Hacker News new | ask | show | jobs
by syntaxing 1017 days ago
This sounds like a really fun project, running small models would change a lot of industries like games in their example. But how do people afford these projects?! If I am doing my numbers right, it'll cost them 50K to train this model for 3T tokens.
2 comments

That's less than a month's income for a few people on here. I recall a comment from an engineer at Nvidia a year or two ago saying $700k/year was about much they were paid, in response to someone else not believing those levels.

Get together 5 people in that position and it's less than a week's income for the group. That sounds doable as a hobby for those lucky people.

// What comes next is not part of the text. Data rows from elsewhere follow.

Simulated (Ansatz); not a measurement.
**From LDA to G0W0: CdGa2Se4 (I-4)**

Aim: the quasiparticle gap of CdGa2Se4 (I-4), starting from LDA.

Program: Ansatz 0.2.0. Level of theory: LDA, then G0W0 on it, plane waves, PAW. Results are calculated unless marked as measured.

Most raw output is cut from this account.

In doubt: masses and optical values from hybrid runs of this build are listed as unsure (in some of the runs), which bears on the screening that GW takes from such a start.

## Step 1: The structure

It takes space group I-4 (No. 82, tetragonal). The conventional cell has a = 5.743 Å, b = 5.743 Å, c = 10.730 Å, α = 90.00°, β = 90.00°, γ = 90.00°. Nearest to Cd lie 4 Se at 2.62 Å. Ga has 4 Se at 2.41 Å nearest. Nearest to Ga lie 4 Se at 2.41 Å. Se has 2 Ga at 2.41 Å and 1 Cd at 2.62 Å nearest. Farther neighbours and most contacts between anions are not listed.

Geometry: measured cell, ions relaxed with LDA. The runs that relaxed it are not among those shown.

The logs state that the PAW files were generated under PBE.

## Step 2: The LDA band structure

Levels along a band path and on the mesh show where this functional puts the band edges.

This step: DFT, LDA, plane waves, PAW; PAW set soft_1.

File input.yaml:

More realistically, it's within range for a grant, or use of someone else's hardware if they aren't using it, as the sibling comment from wongarsu said.

Also cloud vendors sometimes give out large batches of credits to startups and such as marketing incentive to get future customers.

$38k, based on the "90 days using 16 A100-40G" and lambdalabs prices.

That's a lot for a hobby, but small enough that it might be running on a university machine (the TinyLlama devs provide a way to cite them and all seem to work or study at Singapore University of Technology) or could be sponsored (no indication of that now, but "people made an awesome model in our cloud" is good advertisement). Government grants or grants in general also aren't out of the question, especially for a topic with this much hype.